At the same time, it was intolerable that they were being held, and people of the nation, particularly those who were older, increasingly called for America to stand up to these screaming Iranians they watched each night on television.
“This country needs a win,” one of Carter’s people said one day. And now, on April 25, cynical politics and patriotism were mingled, and as the Mayo family slept in Florida, the father landed in the desert in Iran on the raid that was designed to get back hostages, bring America to its feet, as if for a great football touchdown, and insure a president’s reelection.
When Pam Mayo woke up in the morning, one of the kids called from the bedroom, “They tried to rescue the hostages last night. It didn’t work.”
Now, Pam Mayo told herself, we’ll see if you know how to keep yourself under control. She said nothing and got the kids off for school and then went to her job as lunchroom cashier at the grammar school. When she came in, the woman in charge, Brunelle, said, “Have you heard the news?”
“Yes,” Pam said.
“Are you going to be all right?” Brunelle asked.
“As long as the other girls can forget trying to be television news announcers and talk about the weather,” Pam said.
Brunelle laughed and went to her office. Pam sat in the cafeteria kitchen and had coffee. Her husband, she told herself, was dead.
A few minutes later, Brunelle came into the cafeteria. “Pam, could you come with me for a minute?” she said.
Pam put down the coffee and followed the woman into the office. Inside were a doctor, a priest, the base commander, and a sergeant and his wife.
“You didn’t have to come,” Pam Mayo told the doctor.
Then they told her what she had known from the moment Buck Mayo kissed her good-bye.
And today, the nation celebrates its hostages; it examines them and pampers them and exults, and President Carter leaves office with his engineer’s determination intact; he had taken this problem and finally solved it. And Pam Mayo and her children, who gave the most, sit in front of a television set in Michigan and cheer.

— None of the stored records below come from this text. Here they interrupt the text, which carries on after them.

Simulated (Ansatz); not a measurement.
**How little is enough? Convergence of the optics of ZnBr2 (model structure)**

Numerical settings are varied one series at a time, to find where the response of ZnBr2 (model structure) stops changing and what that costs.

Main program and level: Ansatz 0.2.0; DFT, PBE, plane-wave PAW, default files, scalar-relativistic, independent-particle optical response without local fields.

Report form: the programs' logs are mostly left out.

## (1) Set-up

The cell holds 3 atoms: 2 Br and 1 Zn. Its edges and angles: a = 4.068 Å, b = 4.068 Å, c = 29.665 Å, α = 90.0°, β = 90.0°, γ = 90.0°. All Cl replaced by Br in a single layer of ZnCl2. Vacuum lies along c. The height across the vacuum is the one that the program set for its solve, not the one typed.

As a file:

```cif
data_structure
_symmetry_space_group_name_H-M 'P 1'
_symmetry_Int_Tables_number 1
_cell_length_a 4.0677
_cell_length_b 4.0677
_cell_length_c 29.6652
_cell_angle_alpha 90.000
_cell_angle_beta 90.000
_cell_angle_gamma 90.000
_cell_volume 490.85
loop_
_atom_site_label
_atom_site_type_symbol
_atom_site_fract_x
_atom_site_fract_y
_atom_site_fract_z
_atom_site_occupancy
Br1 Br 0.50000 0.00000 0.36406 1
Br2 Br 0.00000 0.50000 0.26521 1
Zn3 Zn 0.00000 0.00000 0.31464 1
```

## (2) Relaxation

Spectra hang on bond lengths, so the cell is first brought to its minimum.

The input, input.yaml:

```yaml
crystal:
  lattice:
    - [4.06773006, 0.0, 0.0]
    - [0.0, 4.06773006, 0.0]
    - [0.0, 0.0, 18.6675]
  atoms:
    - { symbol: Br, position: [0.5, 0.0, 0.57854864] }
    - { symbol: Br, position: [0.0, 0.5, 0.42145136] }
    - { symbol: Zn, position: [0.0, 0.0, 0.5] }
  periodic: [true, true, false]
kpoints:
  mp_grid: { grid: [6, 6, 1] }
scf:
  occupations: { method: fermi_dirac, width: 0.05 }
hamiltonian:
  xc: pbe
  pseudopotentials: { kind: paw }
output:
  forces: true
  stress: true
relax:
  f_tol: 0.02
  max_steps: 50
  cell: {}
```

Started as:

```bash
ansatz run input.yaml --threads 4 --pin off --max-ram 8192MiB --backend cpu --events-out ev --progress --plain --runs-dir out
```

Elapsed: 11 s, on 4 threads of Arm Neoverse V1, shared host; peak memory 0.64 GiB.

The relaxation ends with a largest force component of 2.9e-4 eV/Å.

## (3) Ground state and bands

“When I came back here, people didn’t know how to take me,” she was saying. “I was alone. I wasn’t divorced or embittered by my husband. And they had seen me on television. This is a small town up here. It’s just like a Southern town without an accent. I’ve been away for over thirteen years. Everything is taking a lot of time. Now it might be a little different. It’s over for the hostages and now it’s over for me. I can begin the rest of my life.”
She never understood the politics of Iran. Last fall in Michigan, she forgot to register and did not vote in the November election. She doesn’t want anybody tormenting her with the idea that her husband might have died because of a political campaign. All she knows is that he died as a hero of his country and today, the day that belongs to her, we celebrate his heroism.